How Technology Is Transforming CRE Through Fractional Ownership As far as the real estate industry is concerned, technological advancements--like artificial intelligence and blockchain--have already played a crucial role in its transformation and are continuing to do so
Opinions expressed by Entrepreneur contributors are their own.
You're reading Entrepreneur India, an international franchise of Entrepreneur Media.
Regardless of the industry, it's widely known that every time there's a technological revolution, there is a massive, collective shift in consumer behaviour and buying preferences. Today, people seek convenience and easy access to information in almost everything they go for.
As far as the real estate industry is concerned, technological advancements--like artificial intelligence and blockchain--have already played a crucial role in its transformation and are continuing to do so. Artificial intelligence has transformed the process of analysing consumer behaviour, buying behaviour and identifying potential investors. Adding to this tech-led growth, blockchain has led to the birth of a new way to help buyers and sellers connect, and it has also reduced costs by limiting the role of an intermediate in the transaction process.
Fractional ownership is one more example of a significant technological development which enables multiple people to jointly own a grade-A commercial property previously dominated by ultra HNIs and institutional investors. Since the cost burden and risk exposure are reduced, it is evolving as a ground-breaking way of entering the CRE market for average, middle-class investors, especially new-age investors. So, investors who do not have enough to be big players in the CRE Indian market can now also get into this zone by opting for fractional ownership. This will help them learn how to invest smartly and help them achieve their new-age goals.
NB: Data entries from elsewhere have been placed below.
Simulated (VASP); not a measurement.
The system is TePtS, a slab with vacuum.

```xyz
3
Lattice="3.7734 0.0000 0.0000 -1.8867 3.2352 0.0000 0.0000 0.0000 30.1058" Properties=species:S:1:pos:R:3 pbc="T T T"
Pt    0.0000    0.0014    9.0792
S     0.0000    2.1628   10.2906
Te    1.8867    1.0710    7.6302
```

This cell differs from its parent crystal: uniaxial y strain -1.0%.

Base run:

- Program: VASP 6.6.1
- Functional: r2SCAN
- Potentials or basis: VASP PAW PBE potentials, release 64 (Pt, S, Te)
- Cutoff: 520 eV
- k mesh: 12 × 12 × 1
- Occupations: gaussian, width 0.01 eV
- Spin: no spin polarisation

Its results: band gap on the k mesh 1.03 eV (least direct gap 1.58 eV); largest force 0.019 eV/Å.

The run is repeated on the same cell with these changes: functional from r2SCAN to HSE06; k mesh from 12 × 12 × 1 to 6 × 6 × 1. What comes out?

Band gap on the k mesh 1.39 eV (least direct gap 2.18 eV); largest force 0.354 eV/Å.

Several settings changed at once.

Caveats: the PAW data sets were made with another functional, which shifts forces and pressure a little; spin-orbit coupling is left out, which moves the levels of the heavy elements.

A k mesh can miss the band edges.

Proptech ensures seamless end-to-end transactions
Numerous proptech firms have developed integrated platforms where investors can explore multiple fractional ownership opportunities, invest and keep track of their investments without any inconvenience.
Through checks, digital signatures, and e-KYC, end-to-end online transactions have also become seamless, quick and transparent, thereby completely transforming the process of investing in fractional ownership.
FA ensures transparency and equality
A perfect blend of real estate, finance and technology has made it possible to bridge the information gap regarding the CRE Indian market for investors, which speaks volumes about how proptech platforms have increased transparency. In addition, a cyber security breach has become less probable due to the integration of improved technological tools. It is not only transparent but also safe and secure. It is also driving equality because it is making CRE a haven for average and new-age investors. So, if you want to start investing to achieve your new-age goals, investing in fractional ownership is an effective way to go about it. On these proptech platforms, people can get easy access to stabilised opportunities and a predictable, steady cash flow.
The interest of NRIs in fractional ownership is growing
Steady rental income, hassle-free investments, and long-term capital appreciation are why fractional ownership platforms are garnering a lot of attention from investors, including NRIs. NRIs are also into it because they can invest in it from anywhere. According to industry estimates, close to 30 per cent of NRIs are interested in fractional ownership of CRE in India.
The concept of fractional ownership was introduced in the US in the early 90s, and it gradually started gaining popularity in European countries, like Spain and Italy. Even though it is not as prominent in India as in countries like Hong Kong, the US, and Singapore, India is still witnessing its growing popularity as a viable investment instrument. The interest of Indian investors in fractional ownership is estimated to grow significantly in years to come. This is evident in the fact that according to Mordor Intelligence, the CRE market is expected to grow at a CAGR of 13.85 per cent by 2026, which is better than the average growth rate of 5.8 per cent in residential real estate.
Proptech platforms responsible for the advent of FA in India
Various proptech platforms have already started contributing to its growing popularity by allowing investors to come together on these platforms, invest in a CRE property, and enjoy attractive returns, liquidity, and capital gains. These platforms also manage pay-outs and distribute them to fractional investors effectively. Moreover, innovations such as video tours, machine learning, predictive analysis, and data science have also managed to grant people easy access to all the relevant information they might need about the properties they wish to invest in.
Most new-age investors are tech-savvy and prefer a seamless tech-driven experience, which explains why fractional ownership is likely to witness wider acceptance. Considering the crucial role technology has played till now in transforming the real estate industry, it will continue to be a driving force in making fractional ownership eminent in the future.